In vetoing the measure, Schwarzenegger cited the fragile economy and
said that extending overtime protections could put farms out of
business, or result in lower paychecks for agricultural workers because
farmers would hire more people and cut hours to avoid paying overtime.
The bill's author, Sen. Dean Florez, D-Shafter (Kern County), blasted
the veto. In a statement released by his office, Florez said the
Republican governor sided "with a labor practice derived from the
segregationist South," and that the veto means it is "acceptable to
treat one class of people differently from all others."
"The governor had a chance to make history," said Florez, the son of
farmworkers. "He had a chance to wipe a 70-year-old shame off the books
of California. Instead, he has decided to side with the shameful."
Schwarzenegger, however, wrote in his veto message that agricultural
work is different from other industries and noted that federal law
exempts farmworkers from overtime altogether. The governor also wrote
that he has signed other legislation that helped farmworkers, including
a bill that increased the minimum wage, and noted that he worked with
Florez to enact groundbreaking heat stress regulations.

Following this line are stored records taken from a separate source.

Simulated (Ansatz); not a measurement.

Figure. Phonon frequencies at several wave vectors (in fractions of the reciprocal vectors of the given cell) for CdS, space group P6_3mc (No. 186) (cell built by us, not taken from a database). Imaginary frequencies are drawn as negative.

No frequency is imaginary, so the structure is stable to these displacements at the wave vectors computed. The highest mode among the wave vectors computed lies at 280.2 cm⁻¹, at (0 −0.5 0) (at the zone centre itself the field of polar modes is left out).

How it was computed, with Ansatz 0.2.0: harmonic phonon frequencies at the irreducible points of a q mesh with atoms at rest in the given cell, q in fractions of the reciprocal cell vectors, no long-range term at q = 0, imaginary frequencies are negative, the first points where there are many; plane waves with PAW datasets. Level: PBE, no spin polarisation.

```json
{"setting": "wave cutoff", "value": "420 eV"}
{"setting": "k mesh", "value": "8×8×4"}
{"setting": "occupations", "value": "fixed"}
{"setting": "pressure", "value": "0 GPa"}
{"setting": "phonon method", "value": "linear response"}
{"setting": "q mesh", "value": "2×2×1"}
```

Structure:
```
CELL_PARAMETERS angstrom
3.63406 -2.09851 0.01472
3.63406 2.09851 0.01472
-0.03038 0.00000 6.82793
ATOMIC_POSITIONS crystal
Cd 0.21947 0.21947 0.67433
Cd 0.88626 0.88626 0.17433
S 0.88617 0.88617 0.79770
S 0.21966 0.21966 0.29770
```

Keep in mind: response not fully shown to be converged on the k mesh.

"Unfortunately, this measure, while well-intended, will not improve the
lives of California's agricultural workers and instead will result in
additional burdens on California businesses, increased unemployment and
lower wages," Schwarzenegger wrote.
The bill, approved by lawmakers on largely party-line votes, would have
represented a fundamental shift in the way the state's estimated 700,000
agricultural workers are treated under the law. In addition to the
overtime protections, SB1121 would have given the men and women who work
in California's roughly 25 million acres of farmland the right to take
one day off every seven.
Currently, farmworkers are only eligible for overtime pay after 60 hours
a week or 10 hours a day; they have been exempt from labor protections
enjoyed by millions of other California workers since 1941.
Farmers opposed the bill, saying it isn't fair to compare field workers
to workers in other industries. They noted that farm laborers often put
in long hours in the summer but are hard-pressed to get work during the
winter months.
Farmworkers in California average $10.25 an hour, according to the
nonprofit advocacy group Farmworker Justice.